The natural tendency when things are bad is to retreat to what you know. That strategy worked at one time. It won’t work NOW! We can’t afford to put a toe in the water of new media; we must jump in headfirst. Remember:

“A timid trapeze artist……is a DEAD trapeze artist!”

  1. We must hire web-savvy employees in ALL departments. Disk jockeys are as obsolete as 45’s. We can no longer run our business hiring the same people to do the same jobs they once did. The business has changed and so have the job classifications. In the new media company that also does radio, the jobs we will be hiring for our web designers, IT specialists, code writers, database managers, and digital marketing specialists.

“Do you want to run your business or career as if; the past will last just a few more years? Or, that the future will come faster than you think?”

From what I can see there are two distinct models of how radio will be operated in the future that is emerging.
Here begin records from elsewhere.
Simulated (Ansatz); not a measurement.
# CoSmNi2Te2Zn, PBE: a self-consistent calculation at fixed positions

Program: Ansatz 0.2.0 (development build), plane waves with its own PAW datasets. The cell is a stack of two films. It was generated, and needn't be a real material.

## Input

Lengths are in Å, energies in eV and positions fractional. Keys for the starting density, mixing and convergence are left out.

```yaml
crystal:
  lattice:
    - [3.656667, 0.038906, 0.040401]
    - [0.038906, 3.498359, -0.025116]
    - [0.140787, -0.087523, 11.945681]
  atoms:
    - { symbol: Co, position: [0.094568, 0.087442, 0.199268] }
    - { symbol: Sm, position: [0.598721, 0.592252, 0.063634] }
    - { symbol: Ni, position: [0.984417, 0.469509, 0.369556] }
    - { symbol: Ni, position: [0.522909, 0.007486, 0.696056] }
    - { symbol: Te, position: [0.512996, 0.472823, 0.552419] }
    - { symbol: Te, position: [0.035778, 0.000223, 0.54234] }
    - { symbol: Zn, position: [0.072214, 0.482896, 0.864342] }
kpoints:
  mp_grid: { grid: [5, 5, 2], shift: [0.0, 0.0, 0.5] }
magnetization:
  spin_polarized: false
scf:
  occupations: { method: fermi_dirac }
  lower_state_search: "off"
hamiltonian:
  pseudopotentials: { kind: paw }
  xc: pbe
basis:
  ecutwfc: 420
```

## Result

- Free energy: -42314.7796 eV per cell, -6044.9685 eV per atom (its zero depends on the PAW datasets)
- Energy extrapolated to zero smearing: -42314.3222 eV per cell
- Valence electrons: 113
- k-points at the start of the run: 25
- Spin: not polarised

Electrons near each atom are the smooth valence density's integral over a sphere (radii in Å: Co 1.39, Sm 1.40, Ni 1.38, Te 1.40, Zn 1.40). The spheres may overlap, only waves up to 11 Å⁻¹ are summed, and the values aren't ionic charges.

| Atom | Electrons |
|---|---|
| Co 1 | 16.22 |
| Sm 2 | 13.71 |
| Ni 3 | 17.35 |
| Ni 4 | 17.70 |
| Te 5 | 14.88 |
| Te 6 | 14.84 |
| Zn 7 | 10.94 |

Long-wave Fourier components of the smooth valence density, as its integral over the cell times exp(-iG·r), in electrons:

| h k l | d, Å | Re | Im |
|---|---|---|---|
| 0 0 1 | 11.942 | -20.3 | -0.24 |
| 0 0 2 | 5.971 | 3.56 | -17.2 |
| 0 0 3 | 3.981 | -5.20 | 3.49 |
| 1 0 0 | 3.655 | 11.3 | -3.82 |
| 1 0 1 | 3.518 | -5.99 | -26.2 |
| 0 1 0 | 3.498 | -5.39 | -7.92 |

First; “the low cost, mostly generic, music-based, but higher margin station.” This is the model that the top broadcast companies seem to be embracing. Formats that are somewhat generic (programming from one central location, say San Antonio), with a choice of a nationally 05syndicated morning show, and voice tracked jocks, usually national and generic, or regional, doing several stations a day in the region. Their web sites will be national boilerplate with generic information linked together and sold as part of a larger ad network.